First-Time Homebuyers Find Houses in Foreclosure Listings

by Peter Vernon on Foreclosure Help

Bargain-priced homes in foreclosure listings are attracting first-time homebuyers nationwide.

According to the National Association of Realtors, up to 45 percent of bank home sales in recent weeks involve home purchases made by first-time homebuyers taking advantage of bargain prices in foreclosure listings. In March, over half of total home sales were made to first-time homebuyers, with most of the purchases involving bargain-priced homes in foreclosure listings.

However beneficial the bargain prices are to first-time homebuyers, low prices have been dragging down nationwide home prices to distressed levels. Homes in foreclosure listings typically are priced 20 percent less than new homes.

In March, the national home median price for existing homes decreased by 12.4 percent to $175,200, compared to the median price in March 2008 based on NAR’s report.

But on the other hand, economists say first-time homebuyers could be the group that would pull up the drowning market from the depths by their sheer number. Large numbers of first-time homebuyers could remove much of the unsold inventory in foreclosure listings that are pushing down home prices nationwide.

As homes in foreclosure listings are being snapped up by first-time homebuyers, the total number of previously-bank owned homes for sale on March 31 dropped by 1.6 percent to 3.74 million units.

Housing analysts expect more first-time homebuyers to buy existing homes and houses in foreclosure listings because of record low prices, record low mortgage rates, large numbers of choices in foreclosure listings and the tax credit available for first-time homebuyers.

Distressed homes are attracting more interest because oftentimes they sell well below market value and they are priced lower by over 20 percent than new homes.

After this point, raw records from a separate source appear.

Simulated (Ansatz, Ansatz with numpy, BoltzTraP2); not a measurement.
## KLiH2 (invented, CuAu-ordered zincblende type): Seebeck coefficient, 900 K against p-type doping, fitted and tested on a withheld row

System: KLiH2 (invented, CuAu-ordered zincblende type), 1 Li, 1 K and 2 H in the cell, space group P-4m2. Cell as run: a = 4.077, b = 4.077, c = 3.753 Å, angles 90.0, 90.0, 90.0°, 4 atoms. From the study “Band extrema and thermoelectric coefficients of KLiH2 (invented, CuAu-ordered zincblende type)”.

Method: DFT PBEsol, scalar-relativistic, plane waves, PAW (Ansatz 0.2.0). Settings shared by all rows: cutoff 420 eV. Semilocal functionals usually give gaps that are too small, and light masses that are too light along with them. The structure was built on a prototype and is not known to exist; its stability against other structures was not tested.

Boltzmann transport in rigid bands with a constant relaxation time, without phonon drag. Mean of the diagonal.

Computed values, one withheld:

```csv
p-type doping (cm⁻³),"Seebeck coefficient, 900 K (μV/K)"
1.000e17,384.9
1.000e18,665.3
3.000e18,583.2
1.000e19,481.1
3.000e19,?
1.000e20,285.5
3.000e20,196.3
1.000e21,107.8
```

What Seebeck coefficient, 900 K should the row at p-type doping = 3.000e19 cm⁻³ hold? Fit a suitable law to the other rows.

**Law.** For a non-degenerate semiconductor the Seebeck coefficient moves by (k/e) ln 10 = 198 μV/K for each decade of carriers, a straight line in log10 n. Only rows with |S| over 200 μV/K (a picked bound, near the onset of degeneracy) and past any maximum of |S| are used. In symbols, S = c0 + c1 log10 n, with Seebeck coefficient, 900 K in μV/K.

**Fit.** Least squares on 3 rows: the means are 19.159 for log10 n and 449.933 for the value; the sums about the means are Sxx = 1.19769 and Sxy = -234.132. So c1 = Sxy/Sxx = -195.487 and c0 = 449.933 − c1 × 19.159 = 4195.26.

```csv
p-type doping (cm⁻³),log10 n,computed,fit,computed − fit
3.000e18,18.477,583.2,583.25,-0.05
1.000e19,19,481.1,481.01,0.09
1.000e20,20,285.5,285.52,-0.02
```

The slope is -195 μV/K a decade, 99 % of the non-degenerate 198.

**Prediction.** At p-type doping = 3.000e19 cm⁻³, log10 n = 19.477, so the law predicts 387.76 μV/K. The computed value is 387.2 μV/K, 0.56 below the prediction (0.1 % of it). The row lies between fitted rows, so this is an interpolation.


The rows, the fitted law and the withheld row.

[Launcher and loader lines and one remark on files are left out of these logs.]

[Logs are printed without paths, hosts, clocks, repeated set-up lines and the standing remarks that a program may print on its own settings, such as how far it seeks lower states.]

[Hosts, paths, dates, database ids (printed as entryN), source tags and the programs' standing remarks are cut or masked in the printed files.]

NAR’s chief economist Lawrence Yun said the fact that more first-time homebuyers are attending open houses is one positive sign pointing towards market improvement. He said it is encouraging that first-time homebuyers are taking advantage of record low mortgage rates and the tax credit.

Based on NAR’s report, first-time homebuyers are choosing loans insured by the Federal Housing Administration because FHA requires only about 3.5 percent for the down payment. Last year, the nationwide median down payment for first-time homebuyers was 4 percent, an increase from the 2-percent down payment in 2007.

The volume of FHA-insured loans covering single-family homes has increased last year to over $180 billion, up from the $59 billion volume in 2007. FHA expects billions more in 2009 as first-time homebuyers find in foreclosure listings properties that they can turn into their dream homes.